Consistent with its previous rulings on the Labor Code, on May 23 the California Supreme Court held, in Naranjo v. Spectrum Security Services, Inc., that an employee who successfully sues to recover unpaid meal premiums under Labor Code § 226.7 will also be entitled to derivative wage statement and waiting time penalties under Labor Code sections 226 and 203, respectively. When it comes to meal breaks – and potentially rest breaks too, although the court did not say so explicitly – the rule in California is now three penalties for the price of one substantive violation.
The Naranjo plaintiffs alleged a series of meal period violations, premised on the employer’s failure to maintain a compliant on-duty meal period policy. The case proceeded to a bench trial, where the court concluded that the class members were entitled to a one-hour premium for each workday the noncompliant meal break policy was in effect, as required by Labor Code § 226.7. The trial court also concluded that because those payments were not reflected in the employees’ wage statements, and that because this failure was “knowing and intentional,” the meal period violation triggered a derivative wage statement penalty under Labor Code § 226(e), as well as an award of attorneys’ fees to the plaintiffs’ counsel. Despite the plaintiffs’ request, however, the trial court declined to award waiting time penalties for failure to pay all wages due upon termination under Labor Code § 203, reasoning that the failure to pay meal premiums was not “willful” as required by that statute.

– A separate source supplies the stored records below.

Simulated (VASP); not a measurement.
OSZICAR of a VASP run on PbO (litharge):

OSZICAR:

The Court of Appeal sided with the employer, reversing the award of wage statement penalties under Section 226 and affirming the denial of waiting time penalties under Section 203. The Court of Appeal’s analysis turned on the definition of the word “wage,” defined to mean “labor performed by employees.” Cal. Lab. Code § 200. Analyzing the relevant statute and prior caselaw, the Court of Appeal concluded that “an employee’s lawsuit for meal and rest break violations is not an action brought for the nonpayment of wages,” and that accordingly meal period penalties are owed due to “the employer’s recalcitrance,” not for any work performed by the employee. As such, the remedies for meal period violations are properly characterized as penalties rather than wages, and do not trigger any derivative penalties for wage statement or waiting time violations.
In a unanimous opinion, the California Supreme Court disagreed. Turning first to the question of waiting time penalties under Labor Code § 203, the court characterized the wage vs. penalty dispute as a “false dichotomy,” explaining that meal period premiums are simultaneously “a remedy for a legal violation” and “compensat[ion] for labor performed under conditions of hardship.” Meal period premiums under Section 226.7, it concluded, are both. The court was similarly unpersuaded by the employer’s concerns about the potentially duplicative nature of recovery, explaining that meal period premiums and waiting time penalties are aimed at deterring two separate practices: “One is a remedy for the deprivation of required rest or meal breaks; the other is a remedy for the failure to make prompt payment of unpaid wages when the employee leaves the job.” Viewed in that light, Naranjo found nothing untoward about awarding both penalties for the same violation.
The court’s conclusion was the same for wage statements. It rejected the employer’s argument that no wage statement violation occurred because the wage statements were an accurate reflection of the hours worked and wages paid during the subject pay period. The court pointed to the language of the statute, which requires wage statements to include wages earned: “in other words, all amounts earned and now owing, not just those amounts actually paid.” Because the underlying meal period violation caused the employer to underpay its employees, and because that underpayment was reflected in the wage statements, the court permitted the employee to recover wage statement penalties as well. Naranjo provides no guidance on what (if anything) an employer can do to avoid these knock-on penalties for wage statement and waiting violations, apart from paying studious attention to the manner in which meal and rest breaks are provided. The court makes clear that even wage statements that perfectly reflect all amounts actually paid to employees will not pass muster if meal period violations are subsequently uncovered.